Voice/Vision Holocaust Survivor Oral History Archive

Judy Schreiber - February 1, 2013

Arriving in Theresienstadt

I do have one memory of arriving there. We were taken into these uh, huge room barracks, and I remember being terrified and scared because I think my mother was terrified and scared, and I always absorbed all the uh, always absorbed all the emotion going on around me. Didn't understand it necessarily, but absorbed it. I know I got bitten by a bee on my lip in that, in that it was like a cavernous huge room with hundreds and hundreds of people it seemed to me, shoved in there. It was right after we arrived, cause' we I, I just remember going up there and a bee bit me on the lip, and I never forgot that. It was like, it was very traumatic uh, and it hurt.

Hm.

So uh, that I remember about my arrival there.

Mm-hm.

Uh, we were separated originally, cause' I just remember being with my mom, but at some point down the road and I have no concept about time frames or anything. But eventually, when my dad, I think, became valuable in some fashion to the Nazis, he, he made, he was a basket weaver and he made this basket that was able to catch fish and close them in...

Hm.

A large amount of them at a time. And there were two rivers there, and he was always uh, anyway, the point is we ended up moving into a court yard that was above where, where the walls of Theresienstadt and up at the top there, there were orchards of some sort, fruit trees or things, which I'll explain later. But anyway, down below at the bottom into the wall there was literally a pig sty, it used to be some kind of a farming thing there. And they gave my dad the pig sty, which was uh, I mean, the way I remember it, the size of a little bathroom. Uh, but anyway, that's, we lived in that, my dad renamed it and I don't remember how to say it in Czechoslovakian, but uh, he renamed it the golden pig hotel.

[laughs]

And that's where we lived under the brick walls of the um, um, well, at Theresienstadt was uh, it was walled in.

Mm-hm.

Uh, and uh, at least where we lived up above, there, there were fruit trees and things growing. Uh, one of the reasons that I specifically remember that, is because I have uh, a memory, I have more than one memory, but it's of my dad climbing up the uh, climbing up the walls of Terezin with a rope tied around his middle. I would stand below and he would give me one end of the rope and he would go up there and steal fruit. And my job was to yank the rope if I thought I heard somebody coming.

Uh-huh.

And that was above where we lived, I'm sure that was uh, you know uh, not allowed areas to go to, but uh, he was uh, he was a capable young man when he was in the camp. And I believe, that because of him my mother and I and he survived. I don't know if there was another family unit in that camp that survived.

Really?

As far as I know, we were the only mother, dad, and child that stayed in the same camp.

Mm-hm.

The whole time and survived as a unit.

Why did they keep the, your family unit as a unit? Why did they keep them together as far as you know?

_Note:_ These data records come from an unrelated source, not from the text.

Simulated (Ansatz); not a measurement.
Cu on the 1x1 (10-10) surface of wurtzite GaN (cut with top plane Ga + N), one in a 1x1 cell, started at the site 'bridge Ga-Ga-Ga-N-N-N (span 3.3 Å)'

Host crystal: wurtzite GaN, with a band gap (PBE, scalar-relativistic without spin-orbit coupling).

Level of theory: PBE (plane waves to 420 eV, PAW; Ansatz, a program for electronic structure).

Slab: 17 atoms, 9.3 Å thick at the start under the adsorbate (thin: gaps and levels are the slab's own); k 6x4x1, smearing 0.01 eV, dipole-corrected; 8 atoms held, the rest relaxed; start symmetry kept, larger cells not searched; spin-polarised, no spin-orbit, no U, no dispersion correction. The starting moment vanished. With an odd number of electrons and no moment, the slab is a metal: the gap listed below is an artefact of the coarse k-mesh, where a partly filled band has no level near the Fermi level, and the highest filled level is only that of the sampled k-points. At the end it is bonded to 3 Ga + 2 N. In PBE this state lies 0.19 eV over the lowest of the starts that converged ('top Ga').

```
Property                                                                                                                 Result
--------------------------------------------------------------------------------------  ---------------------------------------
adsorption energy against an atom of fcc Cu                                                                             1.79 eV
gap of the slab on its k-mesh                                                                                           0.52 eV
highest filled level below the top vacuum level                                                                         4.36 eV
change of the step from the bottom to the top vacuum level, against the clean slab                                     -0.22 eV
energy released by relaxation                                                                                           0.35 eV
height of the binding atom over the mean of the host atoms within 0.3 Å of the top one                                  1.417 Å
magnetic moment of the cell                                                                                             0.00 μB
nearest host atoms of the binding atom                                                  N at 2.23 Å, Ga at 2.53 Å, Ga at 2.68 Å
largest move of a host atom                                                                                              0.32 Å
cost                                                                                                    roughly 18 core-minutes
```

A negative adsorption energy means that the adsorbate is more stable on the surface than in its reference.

As far as I know, my understanding is, and this I'm pretty much repeating what's been told me by my dad. He acted as though he couldn't basically read or write. He acted uh, as though he was a uh, totally uneducated man um, that could provide certain services. One of the things that he did that impressed one of the um, big Nazis in the camp was to build this fish catching...

Hm.

Apparatus. And it impressed this guy so much because it gave them fresh fish...

Ah.

For them to eat. Uh, it was an adva...so he, and my dad also made baskets and so, since there was, at least the way my dad describes it, there was no one else that did those specific things there. Uh, so he became the fish catcher for the Nazis, in that he caught fish in this contraption and they eventually made two or three of them and it kept them uh, it, it kept them in food.

Hm.

Uh, that's one thing, the other thing was we lived, not together for a, a period of time. I, I don't have real good concepts about the time thing, but at some point uh, he told me he found this thing and he uh, this pig sty in this courtyard and he requested could he, um. Move my mother and myself in there. And I don't know at what, what point that was or, or, you know, exactly how that came about, but it was granted to him.

Hm.

And that's where, that's where I remember living. I remember the barracks initially.

Mm-hm.

And then I just remember segueing into living in this in, in a wall, in a brick wall with this little pig sty sticking out, it was like a tiny little building built into the wall and that's where we lived.

You're living near a brick wall?

In a brick wall, it's in that painting.

Uh-huh.

See, see the wall behind that?

Yes.

Well, that's where we lived, that little thing used to be a pig sty and that's...

Uh-huh.

He cleaned that out and there was enough room for like uh, I, I don't remember what my parents slept on, but I remember sleeping in a little section on the floor.

Mm-hm.

Was just a regular floor.

Hm.

And that's where we lived 'til the end of the war.

What you say uh, it was about the size of this room?

No, no, no, no, no, no it was about the size of a uh, uh, let's say in today's, well you can see uh, in the painting uh, I would say the size of a uh, I don't know, two small bathrooms put together.

Uh-huh, wow.

You know, something like that.

I see, okay.

Uh, and, and that's where, that's where we lived.